David Baker

b. 1954
David Baker
Though he is known primarily as a poet of the Midwest, David Baker was born in Bangor, Maine in 1954. He spent his childhood in Missouri and attended Central Missouri State University before receiving his PhD from the University of Utah. He has won fellowships and awards from the Poetry Society of America, the Pushcart Foundation, the National Endowment for the Arts and the Guggenheim Foundation. Currently a Professor of English and the Thomas B. Fordham Chair in Creative Writing at Denison University, Baker is also the editor of the Kenyon Review. He lives in Granville, Ohio.

Baker is often described as a poet of place, indebted to the American Romantic tradition of Emerson and Whitman, as well as Frost. His poems typically explore an individual’s sense of and engagement with their natural surroundings, and embrace complicated notions of history, home and memory; Baker himself has delineated the importance of landscape and place to his poetry. In an on-line interview with Paul Holler he said: “I find a connection between my poetry and my place in the world. I am sure that my work would be different if I lived a long time somewhere else; of course it would, though I have no real way of estimating what that would be, how my poems would change. As it is, I can't see how I could write without a devout attention to place—the language, ways of life, my neighbors and family, the rigor and leisure that grow here where I live. Wallace Stevens wrote that ‘we live in the mind.’ But I would add to that, to assert that if we live in the mind, then the mind lives in the body, and the body lives in a particular time and place in the world, taking sustenance, loving, working, laboring in that time and place.”
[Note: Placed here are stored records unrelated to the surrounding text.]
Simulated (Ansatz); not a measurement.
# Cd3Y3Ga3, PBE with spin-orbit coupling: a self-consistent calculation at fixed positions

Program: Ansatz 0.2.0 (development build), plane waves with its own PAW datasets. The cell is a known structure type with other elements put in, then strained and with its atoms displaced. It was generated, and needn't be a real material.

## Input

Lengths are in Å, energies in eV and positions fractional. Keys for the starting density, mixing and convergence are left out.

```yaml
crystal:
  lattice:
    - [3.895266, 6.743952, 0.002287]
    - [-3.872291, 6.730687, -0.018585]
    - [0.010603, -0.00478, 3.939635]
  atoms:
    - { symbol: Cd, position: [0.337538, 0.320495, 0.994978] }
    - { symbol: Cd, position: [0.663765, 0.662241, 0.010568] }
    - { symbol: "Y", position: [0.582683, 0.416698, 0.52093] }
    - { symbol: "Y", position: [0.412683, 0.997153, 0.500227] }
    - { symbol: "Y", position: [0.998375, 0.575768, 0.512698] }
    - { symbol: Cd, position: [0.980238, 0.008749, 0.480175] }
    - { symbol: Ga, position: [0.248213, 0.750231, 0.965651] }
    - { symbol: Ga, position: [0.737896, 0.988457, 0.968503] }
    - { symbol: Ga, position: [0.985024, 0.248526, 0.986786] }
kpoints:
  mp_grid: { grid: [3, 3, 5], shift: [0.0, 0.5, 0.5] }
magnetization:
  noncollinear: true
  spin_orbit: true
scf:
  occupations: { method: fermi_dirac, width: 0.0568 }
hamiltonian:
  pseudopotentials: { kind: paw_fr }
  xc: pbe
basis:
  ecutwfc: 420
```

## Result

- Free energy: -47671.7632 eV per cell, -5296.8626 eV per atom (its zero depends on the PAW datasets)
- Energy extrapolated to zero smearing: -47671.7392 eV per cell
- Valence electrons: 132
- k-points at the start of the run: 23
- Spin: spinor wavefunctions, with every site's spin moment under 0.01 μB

Baker’s collections of poetry include the widely-acclaimed Changeable Thunder (2001), Midwest Eclogue (2007), Never-Ending Birds (2009), and Scavenger Loop (2015). Reviewing Midwest Eclogue for Verse magazine, Kevin Cantwell described the book’s “meditative pastorals and epistolary natural histories” that give the reader “not so much the uneasiness of living in the poem but a sense of the poem as timbre for the uneasiness of the poet’s mind. Baker’s poems trust that ordinary language can still leverage the liminal moment through a kinetic syntax and conversational force.” The poet Carol Muske-Dukes, calling Baker “a reliably illuminating presence in American poetry,” noted that the poems in Never-Ending Birds are “tightly controlled, but aching with loss.” Edward Byrne, writing for the Virginia Quarterly Review, perhaps summarized Baker’s work best. Reviewing the collection Changeable Thunder, Byrne wrote: “Baker speaks to the importance of memory even when selective or ambiguous, the value of life and the language to describe or explain it, the need to know how to connect the past with the present, to blend memories with continuing events in a way that seems to keep all alive simultaneously in our minds, to mourn but also to learn from the past and the people who still reside there for us in order to direct the present wisely or to turn with optimism toward the future.”

In addition to his numerous volumes of poetry, Baker has published three works of literary criticism. Meter in English: A Critical Engagement (1996) is a compilation of essays by various poets responding to a Robert Wallace piece on prosody, while Heresy and the Ideal: On Contemporary Poetry (2000) contains Baker’s own critical essays on individual poets and poems. With his wife, the poet Anne Townsend, Baker compiled and edited the collection The Radiant Lyre: Essays on Lyric Poetry (2009). The book, which grew out of a panel discussion at the 2000 Associated Writers Program conference, considers the traditions, shapes, forms and rhetorical gestures of lyric in three main genres of poetry—the elegy, the ode and the love poem. Baker is also the author of the collection of essays Show Me Your Environment: Essays on Poetry, Poets, and Poems (2014).

Baker told Contemporary Authors: "I have surprised myself, I suppose, by seeing how important poetry has become to my life. I first began writing in college, experimenting as students do with their current subject. I continue now out of something close to necessity. I want to continue to believe that a growing sensitivity toward language nurtures a growing sensitivity toward the user of language—the human being."